NAME

WWW::Crawl::Auto - Crawl pages and automatically switch between HTTP and Chromium

VERSION

This documentation refers to WWW::Crawl::Auto version 0.5.

SYNOPSIS

use WWW::Crawl::Auto;

my $crawler = WWW::Crawl::Auto->new(
    chromium_path  => '/usr/bin/chromium',
    auto_min_bytes => 512,
);

my @visited = $crawler->crawl('https://example.com', \&process_page);

sub process_page {
    my $url = shift;
    print "Visited: $url\n";
}

DESCRIPTION

WWW::Crawl::Auto uses the WWW::Crawl crawling logic but decides, per site, whether to fetch pages with HTTP::Tiny or with a headless Chromium. When a site is detected as dynamic, the crawler switches to Chromium for that authority for the rest of the crawl.

OPTIONS

  • force_chromium: A hostname (or arrayref of hostnames) to always fetch with Chromium.

  • force_http: A hostname (or arrayref of hostnames) to always fetch with HTTP::Tiny.

  • auto_min_bytes: Minimum response size to consider a static page. Defaults to 512.

  • auto_decider: Coderef invoked as auto_decider->($url, $resp, $self) to decide whether Chromium should be used. Return true to use Chromium.

  • retry_count: Number of times to retry Chromium fetches before giving up. Defaults to 0.

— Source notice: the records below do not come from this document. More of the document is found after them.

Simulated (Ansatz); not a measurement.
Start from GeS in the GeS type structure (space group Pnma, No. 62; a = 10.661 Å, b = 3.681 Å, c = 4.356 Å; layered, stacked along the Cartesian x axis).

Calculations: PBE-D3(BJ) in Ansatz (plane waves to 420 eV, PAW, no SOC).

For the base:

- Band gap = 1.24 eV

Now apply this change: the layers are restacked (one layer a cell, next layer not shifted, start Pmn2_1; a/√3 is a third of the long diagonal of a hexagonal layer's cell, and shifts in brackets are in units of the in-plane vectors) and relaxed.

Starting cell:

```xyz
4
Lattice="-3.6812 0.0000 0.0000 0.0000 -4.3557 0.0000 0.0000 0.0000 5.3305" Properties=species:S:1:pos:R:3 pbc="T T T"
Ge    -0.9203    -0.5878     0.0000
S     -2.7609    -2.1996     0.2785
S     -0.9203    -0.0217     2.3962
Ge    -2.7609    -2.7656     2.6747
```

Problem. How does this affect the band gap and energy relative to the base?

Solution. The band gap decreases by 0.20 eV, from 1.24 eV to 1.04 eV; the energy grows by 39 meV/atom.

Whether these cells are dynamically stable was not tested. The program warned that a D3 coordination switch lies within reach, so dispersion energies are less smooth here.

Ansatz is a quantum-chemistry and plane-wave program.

  • debug: Enable debug logging to STDERR when set to a true value.

CONSTRUCTOR

new(%options)

Creates a new WWW::Crawl::Auto object. Options are the same as WWW::Crawl, plus the options listed above.

METHODS

All public methods are inherited from WWW::Crawl.

AUTHOR

Ian Boddison, <bod at cpan.org>

LICENSE AND COPYRIGHT

This software is Copyright (c) 2023-2026 by Ian Boddison.

This program is released under the following license:

Perl